In other words, self-care is oriented towards an individual forming other kinds of attachments and desires that elude or exceed what is imposed upon them. This is possible through a self-reflexive apprehension of the self made possible through self-care.

I am deeply suspicious of self-care’s claim to knowledge of the self. The subject is split and opaque; there is always an unknowability of the subject that has to be negotiated around rather than triumphed over. Some definitions of self-care are oriented towards a self-determined articulation of subjectivity that enjoys a frictionless, stable, and fully formed existence.

In this context, self-care reproduces a particular fantasy of minority discourse: that progress inaugurates more stable social relations. Brought to its logical conclusion, this horizon of possibility can only produce more identities with an authoritative claim to a totalizing/totalized self. Insofar as whiteness is a dead identity (in Lauren Berlant’s sense of the term, where dead here signifies similarly to dead metaphor), minorities are to join the hoary realm of assured mastery where one’s particular identity is simply what is.

The point is instead that there is an instability and ambiguity to identity and subjectivity as such, and we should therefore be organizing more porous societies and communities that don’t circle around sacrosanct identities and attachments. Far from a revolutionary thought, this is still often covered over in discussions of self-care and its relation to communal action. Self-care does not instate a fully formed and known/knowing individual who then engages in social activism; it is an improvisational strategy of negotiating survival in a conflicted world by conflicted subjects.
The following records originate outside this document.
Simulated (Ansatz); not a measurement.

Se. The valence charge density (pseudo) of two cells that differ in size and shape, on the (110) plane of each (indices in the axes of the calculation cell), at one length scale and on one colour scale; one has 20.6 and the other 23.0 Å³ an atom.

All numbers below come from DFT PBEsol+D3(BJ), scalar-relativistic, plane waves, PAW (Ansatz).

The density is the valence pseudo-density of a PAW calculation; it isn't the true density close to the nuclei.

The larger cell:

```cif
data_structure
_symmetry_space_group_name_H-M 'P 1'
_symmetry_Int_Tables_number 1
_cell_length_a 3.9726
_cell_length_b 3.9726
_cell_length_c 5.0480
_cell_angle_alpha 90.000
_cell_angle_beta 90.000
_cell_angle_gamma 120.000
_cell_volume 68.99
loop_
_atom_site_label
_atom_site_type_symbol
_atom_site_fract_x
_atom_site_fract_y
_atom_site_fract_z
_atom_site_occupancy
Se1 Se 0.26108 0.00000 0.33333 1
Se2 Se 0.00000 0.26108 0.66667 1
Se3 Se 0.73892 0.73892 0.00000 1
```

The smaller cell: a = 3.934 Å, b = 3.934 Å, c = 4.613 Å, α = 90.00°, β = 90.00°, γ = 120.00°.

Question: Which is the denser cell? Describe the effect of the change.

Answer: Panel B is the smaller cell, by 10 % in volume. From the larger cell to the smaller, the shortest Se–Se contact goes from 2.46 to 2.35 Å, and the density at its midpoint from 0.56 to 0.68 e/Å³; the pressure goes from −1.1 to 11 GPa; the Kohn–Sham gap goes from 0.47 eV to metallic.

An example of what I am talking about is a situation faced by so many every day– being confronted by endless situations of bigotry. On the one hand, there is the desire to speak out, not just to play teacher but to reaffirm ourselves as speaking subjects. On the other hand, we run into so many situations like this in our everyday lives that it would be impossible to do so. I should emphatically point out that the responsibility is not on individual minorities to do the intellectual and emotional labor of spelling out everything for everyone. Minorities should not be treated as experts on invisible forms of oppression and ways of living, who then have an obligation to enlighten everyone else on what is going on.

This situation is often articulated as an impasse: if minorities don’t speak up about these issues, then how can they expect us to know what is going on? The refusal of minorities to be treated as nodes of data to be accessed by an insular public then justifies the active violence and oppression perpetrated against them. Here once again the problem of knowing resurfaces: an individual should not be presupposed as containing a knowledge that simply must be externalized, and this desire to be fed knowledge is similarly troubling. Interacting with others in general is never a matter of getting to “know” them, but to recognize their unknowability and to forge relations that take this into account. It is not a matter of circumscribing someone as being/knowing x, but to acknowledge the singularity of their own particular personhood and experiences and their complex relations to the world, self, and others.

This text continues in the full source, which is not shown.